Miguel Parra Abril was a Spanish artist who served as court painter to King Ferdinand VII. He is best known for his portraits and still-lifes; mostly of floral arrangements. The famous portrait painter, Vicente López Portaña, was his brother-in-law.
He studied with Benito Espinós, in the School of Flowers and Ornamentation at the Real Academia de Bellas Artes de San Carlos de Valencia. In 1803, he was named an Academician of Merit for flower painting there and, in 1811, received the same title for history painting. While there, he worked at the Estudio de Flores, where he created designs for the silk industry.
In 1812, he was appointed an Assistant Professor of painting at the Academia but, in 1814, failed to succeed Espinós as a Professor. Due to this, in 1815, following the Peninsular War, he moved to Madrid, where he presented the King with several canvases depicting the King's recent triumphal return. This earned him a royal appointment. He eventually had to return to Valencia, due to his parents' poor health, but continued to submit paintings to the court; receiving an annual pension of 600 Ducats. In 1821, he was named Director of Painting at the Academia and, two years, became General Director.

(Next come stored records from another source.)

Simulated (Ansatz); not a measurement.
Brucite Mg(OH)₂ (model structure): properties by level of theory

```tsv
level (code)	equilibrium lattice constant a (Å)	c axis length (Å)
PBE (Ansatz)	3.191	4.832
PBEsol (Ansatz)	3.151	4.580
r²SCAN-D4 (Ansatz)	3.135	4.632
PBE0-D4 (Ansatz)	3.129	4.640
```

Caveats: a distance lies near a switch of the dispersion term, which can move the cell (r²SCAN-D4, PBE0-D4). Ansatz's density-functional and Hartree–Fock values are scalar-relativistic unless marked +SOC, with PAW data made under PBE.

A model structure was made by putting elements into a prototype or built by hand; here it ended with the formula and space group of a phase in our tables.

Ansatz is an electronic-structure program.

After the death of King Ferdinand, he continued to be associated with the court; becoming the favorite painter of the Regent, Maria Christina. Following the Confiscation of 1836, he was entrusted with the collection of works that came into the government's possession from the Convent of Carmen [es], which now forms part of the Museu de Belles Arts de Valencia.
He oversaw the career of his son, José Felipe (1824-1864), who also became a painter. He died while accompanying Josép on a trip to Madrid; to present his works to Queen Isabella II.
His works may be seen at the Museu de Belles Artes, the Royal Palace of Madrid and Valencia cathedral, among others.